Berlin -- In my Kreuzberg neighborhood, the welcome signs are still out for refugees. Across the park, a volunteer center enlists those who want to help handle the newcomers. There are many such volunteers.
That's the upbeat side of the story. The reality of the situation is not so good. Local, state, and federal governments are overwhelmed by the refugees. Unscrupulous hostel and hotel owners have been packing refugees into uninhabitable conditions to make quick profits off government payments. Government payments are so slow, many otherwise good service providers have given up on attending to refugee needs. This includes those offering German language instruction.

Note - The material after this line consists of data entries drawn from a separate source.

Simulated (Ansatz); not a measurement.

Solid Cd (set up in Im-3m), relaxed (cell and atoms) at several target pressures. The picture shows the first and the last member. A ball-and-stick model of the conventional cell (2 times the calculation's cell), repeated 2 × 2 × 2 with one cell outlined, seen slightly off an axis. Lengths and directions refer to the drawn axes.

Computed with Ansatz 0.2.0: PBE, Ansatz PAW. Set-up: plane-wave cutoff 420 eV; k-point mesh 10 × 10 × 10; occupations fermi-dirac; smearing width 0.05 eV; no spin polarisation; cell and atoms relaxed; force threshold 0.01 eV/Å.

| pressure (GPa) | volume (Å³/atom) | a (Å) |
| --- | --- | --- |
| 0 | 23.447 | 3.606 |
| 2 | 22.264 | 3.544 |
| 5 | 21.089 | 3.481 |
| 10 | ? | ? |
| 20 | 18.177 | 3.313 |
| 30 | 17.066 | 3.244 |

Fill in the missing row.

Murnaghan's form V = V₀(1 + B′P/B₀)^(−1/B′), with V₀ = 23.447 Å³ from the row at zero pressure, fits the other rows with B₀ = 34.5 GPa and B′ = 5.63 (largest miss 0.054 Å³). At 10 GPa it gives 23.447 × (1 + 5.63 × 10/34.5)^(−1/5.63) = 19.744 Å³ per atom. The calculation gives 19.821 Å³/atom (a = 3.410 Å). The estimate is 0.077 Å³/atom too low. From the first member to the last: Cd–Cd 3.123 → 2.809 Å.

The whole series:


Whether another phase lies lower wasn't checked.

Last weekend I went over to the Templehof neighborhood to see conditions there. The huge building at the former airport -- still the third largest building in the world -- shows few outward signs of housing thousands of refugees, as it did over the winter. Many have been moved out once their asylum applications were approved. Some refugees have returned to their native countries, not liking the prospects here. Surely being sequestered in an old airplane hangar during long, cold Berlin winter nights was not what refugees hoped for.
Those refugees still in the hangars apparently are not allowed out into the adjoining park, Templehofer Feld, which is fenced off. Looking through the fence, one can see a few children riding bikes on the apron next to the hangars and a few pieces of laundry hung out to dry. It looks desolate.
Kreuzberg is multi-ethnic, so refugees among us do not stand out. Surely there are many. On the U-Bahn, a family of four looks as if they could be refugees. They apparently have been clothed by donations, as their clothes are fresh but ill-fitting. One of the little boys is delighted with an oversized pair of goggle-glasses. The mother looks pleased that her family is safe and together. The father looks worried about the family's future.
Postscript: Two news stories illustrate the latest developments. Der Tagesspiegel reports troubles among refugees who don't want to go back to Templehof hangars. The New York Times gives a more optimistic view of how newcomers are being welcomed in Berlin.